"Through the lens of personal experience, Dr. Armah walks us through the scholarly research on culture, corruption and economics as it applies to the Ghanaian experience. We are left with a partially disappointing picture of a country wealthy in people and resources, but poor in growth but cannot help but imagine that Ghana has turned a corner and that history may well turn out to be kind to the country Dr. Armah clearly loves."-Kenneth Leonard, Associate Professor, University of Maryland at College Park
"Management consultants and corporate leadership experts have often verified Peter Drucker's observation that 'culture eats strategy for breakfast.' This book represents a heartfelt effort to recognize and grapple with the power of culture over economic strategy and development policy. Stephen Armah's reflections on Ghanaian experiences reveal how a deeper appreciation of culture and mindset can help us understand the persistence of corruption and elements of a path forward."

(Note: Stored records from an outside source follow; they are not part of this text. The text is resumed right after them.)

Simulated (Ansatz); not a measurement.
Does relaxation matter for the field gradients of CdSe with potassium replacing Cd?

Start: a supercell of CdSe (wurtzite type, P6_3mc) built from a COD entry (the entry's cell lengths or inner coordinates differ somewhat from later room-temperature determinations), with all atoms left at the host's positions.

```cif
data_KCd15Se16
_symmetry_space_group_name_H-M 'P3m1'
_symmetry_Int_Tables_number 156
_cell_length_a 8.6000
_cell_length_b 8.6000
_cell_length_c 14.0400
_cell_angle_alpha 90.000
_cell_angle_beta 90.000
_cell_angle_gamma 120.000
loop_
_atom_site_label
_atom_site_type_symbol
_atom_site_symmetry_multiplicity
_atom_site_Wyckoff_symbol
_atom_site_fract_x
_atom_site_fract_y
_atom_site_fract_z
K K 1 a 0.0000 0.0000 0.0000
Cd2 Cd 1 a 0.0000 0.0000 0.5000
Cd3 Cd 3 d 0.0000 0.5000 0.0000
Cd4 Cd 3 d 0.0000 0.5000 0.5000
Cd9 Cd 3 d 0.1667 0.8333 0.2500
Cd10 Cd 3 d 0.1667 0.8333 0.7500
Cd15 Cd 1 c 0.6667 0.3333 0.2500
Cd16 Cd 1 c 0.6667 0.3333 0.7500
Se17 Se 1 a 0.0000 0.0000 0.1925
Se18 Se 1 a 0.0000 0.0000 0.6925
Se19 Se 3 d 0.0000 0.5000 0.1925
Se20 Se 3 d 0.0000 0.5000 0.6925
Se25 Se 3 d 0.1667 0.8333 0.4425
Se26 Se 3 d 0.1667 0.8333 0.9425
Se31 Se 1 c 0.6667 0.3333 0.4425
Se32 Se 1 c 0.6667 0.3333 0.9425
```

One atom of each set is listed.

-Alex Winter-Nelson, Director of ACES Office of International Programs, University of Illinois at Urbana-Champaign
"This book is an interesting introduction to the ways in which culture influences economic growth and productivity in Ghana. Using a combination of revealing anecdotes and citations from the literature Dr. Armah explores the ways that culture can positively, and negatively, impact the institutions that are necessary to allow a country to thrive. Aspects of culture that are a hindrance cannot be changed immediately, but can, over time, adapt to improve the country."
-Erik Cheever, Professor, Department of Engineering, Swarthmore College
"An easy and thought provoking read! It contains a bold message that I expect will facilitate an important conversation not only in Ghana but across Africa."
-Saweda Liverpool-Tasie, Associate Professor of Agricultural, Food, and Resource Economics, Michigan State University
"Armah's thesis is that corruption, economic inefficiency, and weak formal institutions are culturally rooted in Ghana, and that the real work of development involves changing the worldviews that give life events their meaning and determine how people respond to formal policies and institutions. This is a controversial argument that will provoke lively debate. Armah's book puts the literature on economic development and culture into dialogue with stories of life in post-independence Ghana."
-Stephen A. O'Connell, Gil and Frank Mustin Professor of Economics, Swarthmore College
Using Ghana as a case study, this book argues that local culture and tradition play a role in shaping economic institutions that operate in a country. This book focuses on how certain cultural practices lead to an environment more susceptible to cronyism and corruption. The book then discusses the relationship between culture and rampant corruption, and how these in sum have harmed Ghana's economic development.
"I have no doubt that culture, in terms of attitudes, values, norms and behavior, is the single most important explanatory factor in Ghana's underdevelopment. It explains the widespread corruption, poor work ethic and indiscipline. These are the issues Stephen Armah courageously takes on in this book as needing to be addressed in Ghana's development." -Stephen Adei, Professor Emeritus, Ashesi University
"Stephen Armah's Nurturing Sustainable Prosperity in West Africa explores and interprets the economics, transnational organizations, socio-cultural politics as contexts and processes for understanding corruption in Ghana, in particular and Africa as a whole. Focusing on the continuous transactions among Ghanaians with reference to their social and personal obligations against the backdrop of the pervasive corruption exemplified in his case studies, Armah clearly explains the process of constructing socio-political mores and policies to remedy or root out chronic corruption. Armah examines the institutionalized and non-formal customary practices that engender nepotism, absenteeism, lawlessness and general malaise that hamper development. The book provides an important analysis and solutions to corruption. It will be of interest to not only to scholars of economics but also, to the general reader, policymakers and servant- leaders in contemporary Africa." -Pashington Obeng, Dean of the Faculty of Arts and Science, Ashesi University
Stephen Armah is Chair of the Business Administration Department at Ashesi University, Ghana. Stephen is also the Director of the Ashesi Economics Lecture Series, the Director for the Business Department's Capstone Research and the Institution's Liaison for the Global Liberal Arts Association. He is the author of several articles in development economics, focusing on institutions, inflation, foreign aid and the economics of the cocoa sector.